Thursday, December 12, 2013

Seance


Seance (2000) aka Korei
Dir. Kiyoshi Kurosawa
Written by Kiyoshi Kurosawa, Tetsuya Onishi
Starring Koji Yakusho, Jun Fubuki, Kitaro



A struggling husband and wife in modern Japan think they’re in luck when they randomly come across a kidnapped girl. See, Wifey can’t hold down a normal job because of her strong psychic abilities, and this is a chance to build the business by stringing the cops along and making their “discovery” of the girl seem like irrefutable evidence of her psychic ability. Things go awry, though, and soon the couple finds themselves trying to cover up their earlier efforts and avoid suspicion of kidnapping.

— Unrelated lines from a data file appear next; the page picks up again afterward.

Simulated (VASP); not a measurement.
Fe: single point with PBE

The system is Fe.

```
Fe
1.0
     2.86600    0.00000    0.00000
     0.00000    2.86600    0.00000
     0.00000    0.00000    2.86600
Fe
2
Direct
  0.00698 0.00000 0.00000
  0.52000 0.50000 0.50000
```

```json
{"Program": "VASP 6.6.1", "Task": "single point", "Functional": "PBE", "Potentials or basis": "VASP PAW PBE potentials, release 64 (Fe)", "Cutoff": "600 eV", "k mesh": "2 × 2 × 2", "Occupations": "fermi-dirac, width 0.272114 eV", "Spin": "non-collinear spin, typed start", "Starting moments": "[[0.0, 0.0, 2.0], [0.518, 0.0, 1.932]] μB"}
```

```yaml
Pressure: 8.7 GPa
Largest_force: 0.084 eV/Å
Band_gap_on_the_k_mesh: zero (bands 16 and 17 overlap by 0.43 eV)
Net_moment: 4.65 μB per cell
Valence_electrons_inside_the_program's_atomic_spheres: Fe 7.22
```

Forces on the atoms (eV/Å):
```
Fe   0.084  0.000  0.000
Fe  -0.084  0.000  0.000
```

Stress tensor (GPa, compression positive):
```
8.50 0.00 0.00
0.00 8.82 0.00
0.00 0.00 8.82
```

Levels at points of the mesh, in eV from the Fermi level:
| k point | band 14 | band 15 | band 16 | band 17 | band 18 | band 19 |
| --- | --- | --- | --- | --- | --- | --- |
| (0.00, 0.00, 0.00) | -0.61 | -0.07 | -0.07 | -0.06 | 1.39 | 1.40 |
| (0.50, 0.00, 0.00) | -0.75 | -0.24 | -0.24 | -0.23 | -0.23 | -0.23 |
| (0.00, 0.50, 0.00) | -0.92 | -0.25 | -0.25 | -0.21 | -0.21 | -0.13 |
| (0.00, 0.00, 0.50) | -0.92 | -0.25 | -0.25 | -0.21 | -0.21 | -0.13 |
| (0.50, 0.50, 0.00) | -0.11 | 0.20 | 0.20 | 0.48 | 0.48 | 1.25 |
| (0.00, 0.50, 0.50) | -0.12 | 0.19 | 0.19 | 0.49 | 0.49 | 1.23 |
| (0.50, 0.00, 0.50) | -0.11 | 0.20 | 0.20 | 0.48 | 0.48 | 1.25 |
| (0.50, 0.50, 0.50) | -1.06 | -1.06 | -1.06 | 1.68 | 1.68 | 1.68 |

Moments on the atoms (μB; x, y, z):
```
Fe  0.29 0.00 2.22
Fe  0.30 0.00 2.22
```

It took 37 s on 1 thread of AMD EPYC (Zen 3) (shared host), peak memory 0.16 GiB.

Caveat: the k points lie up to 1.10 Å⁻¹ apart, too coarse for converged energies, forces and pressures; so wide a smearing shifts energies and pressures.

About halfway through watching this characteristically moody, minimalist thriller from CURE and KAIRO director Kiyoshi “Not Akira” Kurosawa, I suddenly realized it must be a remake of the Richard Attenborough/Kim Stanley British psychological horror classic SEANCE ON A WET AFTERNOON. I didn’t notice it in the credits, but indeed, it’s apparently adapted from the same novel by Mark McShane, though this time with a distinctly Japanese flavor and one major deviation for the plot of the original: The wife, Junco (Jun Fubuki), actually is really psychic in this one.


This meaningfully changes the dynamic of the couple; in the original version (which I’m now regretting not reviewing here) the crux of the horror is on the fact that the wife is a fake -- she has no real powers, but her forceful personality has pushed her husband into implementing her crazy scheme and even covering for her slipping sanity. It’s a horror film about what we can be pushed into by people smarter and bossier than us, and the lies that we have to tell in order to convince ourselves we’re still good people. Kurosawa’s version isn’t really like that, though; we see several supernatural encounters from Junco’s perspective and have no reason at all to believe she’s anything other than completely forthright about her abilities. But they’re much more of a curse than a gift; they interfere with everyday things and prevent her from living a normal life, so you can understand her desperation to seize this unique opportunity to have the world take her seriously. And since it’s random happenstance rather than malice that puts the girl into their hands, the couple is a lot more sympathetic than their British counterparts were.

Quantum physics ruins yet another round of speed-dating


More sympathetic, but also in a way more mysterious. The point of the original film was the drama between the two characters and their conflicting desires. In typical Kurosawa fashion, the husband and wife team this time around are almost completely opaque in their introverted inner pain. It’s hard to really get a fix on them, to understand what exactly pushes them to do something which is ultimately pretty unforgivable. They seem worn out, hollow shells walking around trying to mimic life but spending more and more time with ghosts than with humans (the wife, through her psychic conjuring and the husband, --less literally-- through the recordings from his job as a sound engineer). I sort of think that the caper with the kidnapping victim may be their last bid to rejoin humanity somehow; to connect with the world more meaningfully. But it doesn’t work out too well, if I may be so bold.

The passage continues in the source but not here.